Scientists at the University of Cambridge have peered into the inner workings of lithium-ion batteries to observe ions moving in real time.

The low-cost technique will allow researchers to identify the ‘speed limits’ for battery charging – which can then be used to lower charging times further.

The research, published in Nature, could turbocharge the development of next-gen batteries, which are essential for weaning humanity off of its addiction to fossil fuels.

‘We found that there are different speed limits for lithium-ion batteries, depending on whether it’s charging or discharging,’ said Dr Ashkay Rao from Cambridge’s Cavendish Laboratory, who led the research.

‘When charging, the speed depends on how fast the lithium ions can pass through the particles of active material.

‘When discharging, the speed depends on how fast the ions are inserted at the edges. If we can control these two mechanisms, it would enable lithium-ion batteries to charge much faster.’

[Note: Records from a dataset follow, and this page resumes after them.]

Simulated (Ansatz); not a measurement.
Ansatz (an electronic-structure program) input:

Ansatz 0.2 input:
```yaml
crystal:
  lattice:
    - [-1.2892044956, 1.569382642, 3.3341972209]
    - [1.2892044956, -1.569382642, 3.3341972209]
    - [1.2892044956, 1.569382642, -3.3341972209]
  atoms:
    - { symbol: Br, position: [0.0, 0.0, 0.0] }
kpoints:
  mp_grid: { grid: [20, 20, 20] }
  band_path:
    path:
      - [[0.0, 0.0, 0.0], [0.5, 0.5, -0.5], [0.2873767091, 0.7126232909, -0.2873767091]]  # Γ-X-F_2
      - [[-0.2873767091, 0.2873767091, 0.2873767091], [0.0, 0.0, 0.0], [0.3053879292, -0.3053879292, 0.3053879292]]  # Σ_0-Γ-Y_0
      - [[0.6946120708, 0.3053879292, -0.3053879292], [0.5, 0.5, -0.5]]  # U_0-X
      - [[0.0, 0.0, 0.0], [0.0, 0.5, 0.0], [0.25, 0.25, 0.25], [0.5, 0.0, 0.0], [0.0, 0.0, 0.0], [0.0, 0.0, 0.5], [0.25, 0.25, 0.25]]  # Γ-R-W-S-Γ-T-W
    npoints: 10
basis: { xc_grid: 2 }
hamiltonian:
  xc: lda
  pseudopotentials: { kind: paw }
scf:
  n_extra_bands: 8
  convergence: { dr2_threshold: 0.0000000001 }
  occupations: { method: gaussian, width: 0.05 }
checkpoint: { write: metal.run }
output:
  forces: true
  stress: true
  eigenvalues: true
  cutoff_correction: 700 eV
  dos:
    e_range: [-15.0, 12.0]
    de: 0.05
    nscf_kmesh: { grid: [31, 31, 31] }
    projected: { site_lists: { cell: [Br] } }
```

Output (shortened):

Previous techniques to look into batteries were time-intensive and expensive, like electron microscopy and X-ray synchrotrons, but the Cambridge technique, using optical microscopy, offered better resolution at a lower price – and uses existing equipment.

The technique could be vital for electric cars

‘This lab-based technique we’ve developed offers a huge change in technology speed so that we can keep up with the fast-moving inner workings of a battery,’ said co-author Dr Christoph Schnedermann from the Cavendish Laboratory.

‘The fact that we can actually see these phase boundaries charging in real time was really surprising. This technique could be an important piece of the puzzle in the development of next-generation batteries.’

Lithium-ion batteries are used in almost every electric device, from electric cars to smartphones – but high capacity and fast charging times are needed to be a competitor to the instantly-available and energy dense fossil fuels.

‘A better battery is one that can store a lot more energy or one that can charge much faster – ideally both, said Schnedermann.

‘But to make better batteries out of new materials, and to improve the batteries we’re already using, we need to understand what’s going on inside them.’

To improve lithium-ion batteries and make them charge faster, it’s necessary to look at what’s happening inside the batteries in real time.

PhD student and author Alice Merryweather said: ‘To really study what’s happening inside a battery, you essentially have to get the microscope to do two things at once: it needs to observe batteries charging and discharging over a period of several hours, but at the same time it needs to capture very fast processes happening inside the battery.’